“The most important part of my job is to keep my now-23,000 employees focused on the great work we do every day,” she said. “I feel like we put our heads down, we plow through our very difficult jobs. Maybe my best contribution…would be keeping everyone focused, not listening to the noise.”
Then too, there is the matter of appearances—the very existence of a single man with more than one trillion dollars in his pockets in a world of extreme wealth inequality. “Today, Elon Musk, a trillionaire, pays the same amount into Social Security as someone making $184,500,” posted Vermont Senator Bernie Sanders on the Musk-owned X. “If we end that absurdity and lift the cap on taxable income, we can make Social Security solvent for 75 years and expand benefits by $2,400.”
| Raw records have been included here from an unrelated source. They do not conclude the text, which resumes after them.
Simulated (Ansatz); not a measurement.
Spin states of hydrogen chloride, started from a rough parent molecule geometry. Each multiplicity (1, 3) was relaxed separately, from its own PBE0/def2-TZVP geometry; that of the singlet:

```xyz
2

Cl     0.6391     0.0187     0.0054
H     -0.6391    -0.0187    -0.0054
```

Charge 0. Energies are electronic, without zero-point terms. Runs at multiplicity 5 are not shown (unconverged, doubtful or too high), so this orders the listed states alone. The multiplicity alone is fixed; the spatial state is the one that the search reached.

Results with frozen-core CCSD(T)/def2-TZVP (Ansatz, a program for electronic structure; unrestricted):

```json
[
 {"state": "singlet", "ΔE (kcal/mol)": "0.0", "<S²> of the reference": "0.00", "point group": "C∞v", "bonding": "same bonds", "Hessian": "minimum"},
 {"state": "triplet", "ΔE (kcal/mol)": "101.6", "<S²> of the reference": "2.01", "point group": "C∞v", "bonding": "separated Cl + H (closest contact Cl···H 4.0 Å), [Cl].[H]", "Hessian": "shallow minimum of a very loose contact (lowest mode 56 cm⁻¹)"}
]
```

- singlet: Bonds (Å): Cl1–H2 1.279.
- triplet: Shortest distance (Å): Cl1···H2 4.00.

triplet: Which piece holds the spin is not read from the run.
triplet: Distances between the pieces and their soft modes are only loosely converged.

“Think Musk the Billionaire was bad?” wrote The Guardian. “Brace Yourself for Musk the Trillionaire.”
The Wall Street Journal, meantime, took the opposite view. In a commentary headlined “In Defense of Trillionaires,” contributor Novi Zhukovsky wrote, “Mr. Musk’s companies have kept America at the forefront of two of the defining industries of our era, employed tens of thousands of American workers, and—by going public, as Tesla did in 2010—given ordinary Americans the opportunity to share in their economic success.”